BY MARY SERUMAGA NOVEMBER 29, 2023
Like other British imperial possessions, Palestine was acquired on the cheap and under false pretences, official corruption sealing a deal doomed to end in perpetual violence.
“Zionism will fail, the experiment to which the noble Earl referred will fail, the harm done by dumping down an alien population upon an Arab country – Arab all around in the hinterland – may never be remedied…what we have done is, by concessions, not to the Jewish people but to a Zionist extreme section, to start a running sore in the East, and no one can tell how far that sore will extend.”

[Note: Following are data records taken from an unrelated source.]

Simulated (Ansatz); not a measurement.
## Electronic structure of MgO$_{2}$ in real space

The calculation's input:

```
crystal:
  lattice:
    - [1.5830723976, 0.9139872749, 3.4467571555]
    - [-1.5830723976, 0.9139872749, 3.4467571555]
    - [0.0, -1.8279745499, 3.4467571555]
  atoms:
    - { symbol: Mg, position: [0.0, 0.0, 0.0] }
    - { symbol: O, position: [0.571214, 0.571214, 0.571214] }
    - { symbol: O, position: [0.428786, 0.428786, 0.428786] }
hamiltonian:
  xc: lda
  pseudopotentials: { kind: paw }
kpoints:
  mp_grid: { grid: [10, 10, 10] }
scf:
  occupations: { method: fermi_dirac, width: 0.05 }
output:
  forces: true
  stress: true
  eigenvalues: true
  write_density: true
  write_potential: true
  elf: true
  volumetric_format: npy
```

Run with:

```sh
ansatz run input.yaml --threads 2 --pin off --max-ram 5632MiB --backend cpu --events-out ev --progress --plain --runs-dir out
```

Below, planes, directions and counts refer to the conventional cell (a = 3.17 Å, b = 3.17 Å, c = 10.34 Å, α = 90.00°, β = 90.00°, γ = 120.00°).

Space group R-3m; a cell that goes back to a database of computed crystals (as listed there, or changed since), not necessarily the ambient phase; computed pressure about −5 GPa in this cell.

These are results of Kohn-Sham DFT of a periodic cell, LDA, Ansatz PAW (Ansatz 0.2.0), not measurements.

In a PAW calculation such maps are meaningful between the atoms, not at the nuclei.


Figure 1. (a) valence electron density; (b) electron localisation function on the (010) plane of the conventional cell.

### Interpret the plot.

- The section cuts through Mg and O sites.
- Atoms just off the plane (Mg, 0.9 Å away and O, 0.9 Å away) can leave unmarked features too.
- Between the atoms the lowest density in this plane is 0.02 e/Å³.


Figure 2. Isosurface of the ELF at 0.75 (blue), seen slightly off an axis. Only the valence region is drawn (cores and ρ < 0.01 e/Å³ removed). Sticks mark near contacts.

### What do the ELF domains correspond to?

– British Government, Hansard, House of Lords, 21 June 1922, p. 1025
Although Palestine fell under the sway of the British Empire more than twenty years after what became the Uganda Protectorate (1894) and Kenya Protectorate (1895), the rationale and methods of effecting the conquest were the same. Southern Rhodesia, now Zimbabwe (1923) became a British colony in the same month and year the British Mandate over Palestine came in to force. Like Palestine, Tanganyika (1919) was put under British Protection by the League of Nations having been confiscated from Germany, a previous imperial power that had lost its colonial territories to reparations in the Versailles Treaty.
Background
To understand how Palestine became a British Mandated Territory it is necessary to return to the 19th century when, together with what became Iran, Iraq (Mesopotamia), Syria, Jordan, Lebanon and Palestine, were part of the Ottoman Empire. Chotzidis’s paper indicates that the Ottoman Empire (OE) was heavily in debt on the international money market as well as to domestic banks, in 1917. Much of the debt arose from persistent budget deficits consequent on the extravagance of the Sultan (who had no difficulty borrowing on the international market despite his known poor governance). The OE’s participation in the Crimean War (1854-56) added to the unsustainable debt burden.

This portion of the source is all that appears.